The Wind Rises


Hiyao Miyazaki’s last film as writer/director is a sumptuous visual feast. The Wind Rises may not be as much fun as some of Studio Ghibli’s more child-friendly films, but it has charm, beauty and breathtaking sequences. It is a glorious farewell showcase for the genius of the great Japanese animator.

The Wind Rises is a fictionalised biography of Jiro Horikoshi, designer of the Mitsubishi A6M fighter plane. It is also a love story, loosely based on Tatsuo Hori’s novel The Wind has Risen (1937). Brave Jiro (voiced in the dubbed version by Joseph Gordon-Levitt) grows up reading aviation magazines and dreams of becoming a pilot. Shortsighted, with his round bottle-top glasses, he decides to design and create aircraft instead. Throughout the film the famous Italian aeronautical designer Caproni appears in his dreams as a kind of mentor. ‘Aeroplanes are beautiful dreams,’ he tells Jiro, ‘and engineers turn dreams into reality.’

Jiro first meets his future wife, Nahoko (voiced by Emily Blunt) during the Great Kanto Earthquake of 1923, when he piggy-backs her injured mother to safety. This sequence is Spielberg-like in its sweep: the earthquake roars like Godzilla, toppling houses like dominoes; fires spring up, snowing black ash and embers. As the tremors subside, we see a close-up of shaking pebbles. An aerial shot of panicking crowds features expressive faces– more Breugel than Lowry.

Miyazaki’s attention to detail and the beauty of his team’s artwork is awe-inspiring. From the mesh of mosquito nets, blades of grass ruffled by the breeze, flowers and technical drawings to sun-dappled woods and azure skies with cumulus clouds. The gorgeous watercolour sunsets are reminiscent of paintings of J.M.W. Turner or Monet; shadows on houses look like the work of Edward Hopper. It feels at times as if you are in an animated art gallery.

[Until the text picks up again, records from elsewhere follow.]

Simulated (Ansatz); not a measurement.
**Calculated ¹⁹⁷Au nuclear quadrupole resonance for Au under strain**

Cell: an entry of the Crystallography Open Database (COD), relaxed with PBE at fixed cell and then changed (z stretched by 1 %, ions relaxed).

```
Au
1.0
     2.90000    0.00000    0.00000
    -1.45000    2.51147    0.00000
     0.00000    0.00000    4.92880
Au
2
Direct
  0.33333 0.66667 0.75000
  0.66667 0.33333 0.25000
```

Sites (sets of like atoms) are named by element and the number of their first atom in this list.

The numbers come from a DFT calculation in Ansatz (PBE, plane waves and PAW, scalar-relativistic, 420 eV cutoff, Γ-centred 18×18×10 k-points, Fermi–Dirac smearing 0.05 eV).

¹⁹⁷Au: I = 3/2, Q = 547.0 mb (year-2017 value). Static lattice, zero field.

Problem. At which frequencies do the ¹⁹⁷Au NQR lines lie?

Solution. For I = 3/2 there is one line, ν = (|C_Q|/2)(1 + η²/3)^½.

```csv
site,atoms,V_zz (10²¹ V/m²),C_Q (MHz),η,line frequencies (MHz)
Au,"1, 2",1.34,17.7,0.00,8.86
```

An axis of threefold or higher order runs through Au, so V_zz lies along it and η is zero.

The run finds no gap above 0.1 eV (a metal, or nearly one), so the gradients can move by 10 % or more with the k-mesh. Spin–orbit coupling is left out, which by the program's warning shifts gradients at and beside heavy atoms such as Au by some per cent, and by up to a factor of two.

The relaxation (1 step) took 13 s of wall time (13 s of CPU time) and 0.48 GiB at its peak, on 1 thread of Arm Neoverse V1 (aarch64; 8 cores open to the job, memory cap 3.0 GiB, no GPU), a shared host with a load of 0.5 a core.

But the Second World War is looming and Jiro’s planes will destroy much off this beauty. The Wind Rises has an anti-war message, in keeping with Miyazaki’s other films, but this central paradox – that beautiful creations can cause death and destruction – is not explored in any depth. The closest we get is a dream discussion between Jiro and Caproni about his work: ‘which world will you choose?’ asks the Italian. ‘I just want to create beautiful aeroplanes,’ replies Jiro. Later he says ‘we’re not arms merchants. We’re just trying to make good aircraft.’ He is not shown agonising over the morality of designing weapons of mass destruction.

Unlike most of Studio Ghibli’s other films, this is not really suitable for young children. Its adult themes and dry engineering details (‘split slats and flaps on the leading edges’) will probably have them fidgeting. At over two hours long, The Wind Rises does occasionally feel too slow and ponderous. But, as with films such as My Neighbour Totoro, which doesn’t have much in the way of plot, Miyazaki encourages you to slow down, to dream and immerse yourself in his world. The sound of raindrops spattering on Nahoko’s white parasol reminds us of Totoro.

There is comic relief to be had in Jiro’s cross little boss. In the dubbed version, Martin Short is hilarious as Kurokawa. With his screwed up little face, angry bark and flapping hair he is like Team America’s puppet of Kim Jong il. When Jiro announces he is getting married, Kurokawa says ‘I thought you would marry an aeroplane,’ and he rather spoils the dignity of the marriage ceremony by referring to his worker as an ‘insensitive chucklehead.’ You wonder how the translator came up with that one.

The Wind Rises is the most Japanese of Miyazaki’s films. In its depiction of life in Tokyo in the 1920s and 1930s it feels like a love letter to the pre-War past.